People here all have cool backgrounds and interesting stories Most people at Northwestern aren’t vapid, moronic human beings. We’re all pretty cool and interesting. I even know someone from a town who had a guy going around fucking sheep. Yes, you read that right.

Dressing up for parties isn’t as fun and sexy as you thought it’d be In fact, it’s really tiring… I’m just straight up exhausted with seeing decked-out freshmen walk into parties rolling 30-deep. It’s 7 degrees outside. Ditch the skirt that leaves absolutely nothing to the imagination and do your best to obtain a little self-respect.

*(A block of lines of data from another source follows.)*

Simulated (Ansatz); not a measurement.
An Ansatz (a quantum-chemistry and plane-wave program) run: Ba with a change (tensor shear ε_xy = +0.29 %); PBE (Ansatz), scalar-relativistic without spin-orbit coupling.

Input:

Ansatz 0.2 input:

Dignity is hard! Your hookups will definitely come back to haunt you on your walk down Sheridan Road, and you wont know if a) they remember you and b) if you should say hi. You’ll also probably have had some less than stellar nights and moments at parties where “What the fuck?” was the only possible reaction. Hold your head high and suck it up. You’re better than those moments and people will forget about it. Probably.

That awkwardness doesn’t mean you should be unfriendly as fuck, however. Don’t reinforce the stereotype that we nerds here at Northwestern are also socially incompetent. We all know that you remember taking shots to big booty hoes this weekend, so acknowledge me when I pass you by.

You shouldn’t be pretending to “know” people Remember that one time you walked up to that frat house, dropped a random Facebook friend’s name, and was promptly told that he was out of the country? Yeah, you’re always going to feel weird about that one. Make real connections and don’t abuse your friendships in order to get drunk.

And if you haven't learned anything else, you must have learned that applications to write for Sherman Ave are available NOW.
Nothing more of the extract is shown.